Concurrency and Throughput

  • JavaScript execution in Node.js is single threaded, so concurrency refers to the event loop's capacity to execute JavaScript callback functions after completing other work

    • Any code that is expected to run in a concurrent manner must allow the event loop to continue running as non-JavaScript operations, like I/O, are occurring
  • As an example, let's consider a case where each request to a web server takes 50ms to complete and 45ms of that 50ms is database I/O that can be done asynchronously

    • Choosing non-blocking asynchronous operations frees up that 45ms per request to handle other requests
    • This is a significant difference in capacity just by choosing to use non-blocking methods instead of blocking methods
  • The event loop is different than models in many other languages where additional threads may be created to handle concurrent work

process.nextTick()

  • Every time the event loop takes a full trip, we call it a tick

  • When we pass a function to process.nextTick()

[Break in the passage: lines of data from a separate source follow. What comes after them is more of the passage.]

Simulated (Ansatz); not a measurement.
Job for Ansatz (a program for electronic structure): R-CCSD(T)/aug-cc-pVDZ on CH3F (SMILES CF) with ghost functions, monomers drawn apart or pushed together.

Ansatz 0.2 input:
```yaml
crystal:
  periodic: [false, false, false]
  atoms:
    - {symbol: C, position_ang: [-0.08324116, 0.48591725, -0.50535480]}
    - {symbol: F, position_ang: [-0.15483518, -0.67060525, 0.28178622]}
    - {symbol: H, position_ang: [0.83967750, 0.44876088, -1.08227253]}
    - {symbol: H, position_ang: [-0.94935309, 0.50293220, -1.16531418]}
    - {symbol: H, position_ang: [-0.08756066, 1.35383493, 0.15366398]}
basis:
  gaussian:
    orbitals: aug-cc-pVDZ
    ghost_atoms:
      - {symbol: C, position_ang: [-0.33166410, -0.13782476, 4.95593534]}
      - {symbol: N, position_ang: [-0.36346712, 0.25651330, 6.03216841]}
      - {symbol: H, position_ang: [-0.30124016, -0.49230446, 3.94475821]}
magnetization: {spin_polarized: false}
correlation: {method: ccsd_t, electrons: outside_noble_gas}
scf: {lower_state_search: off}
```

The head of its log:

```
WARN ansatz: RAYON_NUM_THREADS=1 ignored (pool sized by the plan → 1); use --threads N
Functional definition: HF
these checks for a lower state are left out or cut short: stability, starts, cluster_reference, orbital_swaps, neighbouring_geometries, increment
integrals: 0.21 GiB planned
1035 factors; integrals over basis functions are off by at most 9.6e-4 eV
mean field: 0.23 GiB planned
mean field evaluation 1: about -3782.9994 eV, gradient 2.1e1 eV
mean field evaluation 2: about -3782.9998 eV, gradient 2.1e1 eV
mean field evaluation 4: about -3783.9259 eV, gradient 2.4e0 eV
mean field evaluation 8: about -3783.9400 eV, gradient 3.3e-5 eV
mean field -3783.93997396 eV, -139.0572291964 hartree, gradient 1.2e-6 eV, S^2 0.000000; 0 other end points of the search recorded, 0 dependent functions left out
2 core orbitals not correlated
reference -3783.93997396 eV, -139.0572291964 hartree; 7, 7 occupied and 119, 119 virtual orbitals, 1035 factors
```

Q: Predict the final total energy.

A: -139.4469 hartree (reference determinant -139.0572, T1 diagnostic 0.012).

    • we instruct the engine to invoke this function at the end of the current operation, before the next event loop tick starts
    process.nextTick(() => {
    // do something
    });
  • The event loop is busy processing the current function code

    • When this operation ends, the JS engine runs all the functions passed to nextTick calls during that operation
      • It's the way we can tell the JS engine to process a function asynchronously (after the current function), but as soon as possible, not queue it
    • Calling setTimeout(() => {}, 0) will execute the function at the end of next tick, much later than when using nextTick() which prioritizes the call and executes it just before the beginning of the next tick
  • Use nextTick() when you want to make sure that in the next event loop iteration that code is already executed

setImmediate()

  • When you want to execute some piece of code asynchronously, but as soon as possible

    • use the setImmediate() function provided by Node.js
  • Any function passed as the setImmediate() argument is a callback that's executed in the next iteration of the event loop

  • A function passed to process.nextTick() is going to be executed on the current iteration of the event loop after the current operation ends

    • This means it will always execute before setTimeout and setImmediate
  • A setTimeout() callback with a 0ms delay is very similar to setImmediate()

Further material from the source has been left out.